The Horns of Entitlement: When Privilege Replaces Merit
India’s elite—the children of politicians, bureaucrats, IAS and IPS officers—are growing horns. Not the kind that signify strength or wisdom, but the kind that symbolize entitlement, arrogance, and a dangerous detachment from reality. Their confidence? Fake. Their achievements? Often inherited. Their values? Non-existent.
Strip away the money, remove the prestige, and they are left exposed—ordinary individuals without the cushion of inherited influence. Yet, they parade around with an air of superiority, mistaking privilege for competence, confusing nepotism with merit, and believing their inherited status is a substitute for hard-earned knowledge and true ability.
Confidence Without Substance
True confidence is not a byproduct of wealth. It does not come from being chauffeured in government cars or from knowing the right people in power. Real confidence is built through education, experience, and struggle—something many of these privileged kids have never known. While they flaunt their last names like badges of honor, millions of hardworking students in India grind day and night, battling an unfair system where their merit is overshadowed by someone’s family connections.
Look at them—strutting into universities with their VIP quotas, landing jobs without interviews, sitting on high chairs they did not earn. Meanwhile, the truly talented are often forced to migrate abroad, disillusioned by a system that rewards surnames over skills. The consequence? A brain drain where India loses its best minds while those who remain bask in unearned glory.
The Corrupt Cycle of Inherited Power
The children of bureaucrats become bureaucrats. The offspring of politicians become politicians. Why? Because they are groomed not to serve, but to inherit power like an ancestral jewel. This cycle ensures that the system remains stagnant, filled with individuals who mimic the gestures of leadership without its essence. They inherit the perks but not the purpose, the power but not the responsibility.
The reality is stark: If you remove their privilege, they get floored. Take away the money, the fake respect, and the pre-scripted networks of influence, and they collapse. They are unprepared for real competition, for the kind of survival that the average Indian faces daily.

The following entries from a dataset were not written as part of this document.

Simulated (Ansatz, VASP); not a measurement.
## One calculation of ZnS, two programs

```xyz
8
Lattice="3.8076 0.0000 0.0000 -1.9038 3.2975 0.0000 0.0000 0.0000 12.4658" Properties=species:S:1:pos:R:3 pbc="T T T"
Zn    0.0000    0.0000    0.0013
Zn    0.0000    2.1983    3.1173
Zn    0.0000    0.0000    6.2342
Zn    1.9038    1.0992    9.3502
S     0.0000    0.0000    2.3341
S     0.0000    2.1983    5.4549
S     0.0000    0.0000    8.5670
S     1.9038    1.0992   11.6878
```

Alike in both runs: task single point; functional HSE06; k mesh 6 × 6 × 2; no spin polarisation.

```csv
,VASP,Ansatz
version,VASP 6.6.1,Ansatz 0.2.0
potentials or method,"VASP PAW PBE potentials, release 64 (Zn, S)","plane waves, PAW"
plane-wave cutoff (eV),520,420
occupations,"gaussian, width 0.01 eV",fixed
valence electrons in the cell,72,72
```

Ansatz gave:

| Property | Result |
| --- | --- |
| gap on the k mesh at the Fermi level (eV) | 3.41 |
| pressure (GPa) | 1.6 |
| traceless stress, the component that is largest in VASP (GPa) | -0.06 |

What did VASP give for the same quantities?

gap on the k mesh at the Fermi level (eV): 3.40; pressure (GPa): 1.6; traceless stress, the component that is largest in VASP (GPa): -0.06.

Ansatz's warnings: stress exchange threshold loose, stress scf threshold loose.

Where Real Confidence Comes From
Confidence should come from education—the kind that challenges you, forces you to think critically, and prepares you to stand on your own feet. It should come from proving oneself in the face of adversity, not from inherited wealth or parental influence. The irony is that India, the land of Buddha, Ambedkar, and Kalam, now mass-produces dynasts who believe leadership is their birthright, not something to be earned.
Real progress can only happen when meritocracy triumphs over nepotism. When a child from a rural school gets the same opportunities as the son of a politician. When an aspiring bureaucrat from a humble background can compete fairly with the child of an IAS officer. When leadership is about capability, not inheritance.
Until then, India will continue to be a country where true talent is forced to kneel while mediocrity rides on the shoulders of nepotism. And as long as that remains, our so-called leaders will only be kings and queens of an empire of illusions, ruling over a nation that deserves better.